KEVIN HARRIS: This next question is rather wordy, Dr. Craig.

DR. CRAIG: Maybe what we can do is take it piecemeal rather than go through the whole thing.

KEVIN HARRIS: OK. If everybody will hang with us we'll get through this. “On your interpretation of the Trinity dogma, ‘hypostasis’ and ‘person’ terms, you have lost two hypostases.”

DR. CRAIG: What he's saying is that in the Trinity the classic doctrine of the Trinity is one substance with three hypostases. He's saying I've lost two of them – I'm a Unitarian in effect! OK, go ahead.

KEVIN HARRIS: He spells it “hypostasis.”

DR. CRAIG: Right. That's the Greek transliteration – hypostasis. I pronounce it with a “u” sound because that's what the “y” transliterates in the Greek.

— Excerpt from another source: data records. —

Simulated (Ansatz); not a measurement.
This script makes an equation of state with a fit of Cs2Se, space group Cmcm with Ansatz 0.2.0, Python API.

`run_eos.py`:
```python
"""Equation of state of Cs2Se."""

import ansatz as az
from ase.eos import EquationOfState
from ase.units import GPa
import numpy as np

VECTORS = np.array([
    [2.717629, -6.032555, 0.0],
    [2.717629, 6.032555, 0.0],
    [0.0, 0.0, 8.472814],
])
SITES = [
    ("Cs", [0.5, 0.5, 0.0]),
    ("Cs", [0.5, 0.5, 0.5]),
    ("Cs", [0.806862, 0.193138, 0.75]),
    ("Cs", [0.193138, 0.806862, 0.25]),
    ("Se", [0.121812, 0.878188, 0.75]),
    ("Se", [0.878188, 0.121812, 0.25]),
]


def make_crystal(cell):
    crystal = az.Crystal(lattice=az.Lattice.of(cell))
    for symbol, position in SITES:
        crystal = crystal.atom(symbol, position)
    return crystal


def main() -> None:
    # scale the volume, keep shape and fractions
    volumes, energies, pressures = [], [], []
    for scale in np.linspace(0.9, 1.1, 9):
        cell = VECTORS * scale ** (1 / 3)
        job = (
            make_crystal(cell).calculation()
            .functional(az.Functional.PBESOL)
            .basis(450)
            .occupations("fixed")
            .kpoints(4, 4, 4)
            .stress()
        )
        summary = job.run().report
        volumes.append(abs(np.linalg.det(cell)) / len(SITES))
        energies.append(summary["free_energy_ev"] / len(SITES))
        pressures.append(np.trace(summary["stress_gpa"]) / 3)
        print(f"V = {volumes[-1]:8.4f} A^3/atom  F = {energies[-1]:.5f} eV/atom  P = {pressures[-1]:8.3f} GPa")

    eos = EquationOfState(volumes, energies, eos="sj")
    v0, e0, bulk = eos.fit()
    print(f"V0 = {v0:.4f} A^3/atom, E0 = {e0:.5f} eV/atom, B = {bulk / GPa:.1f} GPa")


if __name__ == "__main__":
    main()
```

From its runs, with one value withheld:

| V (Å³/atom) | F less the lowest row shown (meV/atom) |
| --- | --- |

KEVIN HARRIS: “You perhaps misunderstood relation between theological terms – a hypostasis and a person. There are beings with ‘I’ and without ‘I.’”

DR. CRAIG: What he's saying here is that there are hypostases that are not persons, and that's certainly correct. A hypostasis is a property bearer – something that bears a certain nature. So you could have a horse hypostasis. But the point is that a rational hypostasis is a person. So the hypostases of the Trinity – the three hypostases – are three persons because they are rational hypostases. That's what the questioner seems to be missing.

KEVIN HARRIS: He says, “We use the theological term ‘person’ for denoting only beings with ‘I’ and when we do so this term ‘person’ is identical to the theological term ‘hypostasis.’”

DR. CRAIG: OK, so he's saying when I use a first-person indexical pronoun “I” (like, “I believe this” or “I think this”) that “I” refers to the person that I am. That's correct.

KEVIN HARRIS: “The last term ‘hypostasis’ is used for denoting all things both with ‘I’ and without ‘I.’”

DR. CRAIG: And that's the point that you can have non-rational hypostases like a horse or a sheep or something.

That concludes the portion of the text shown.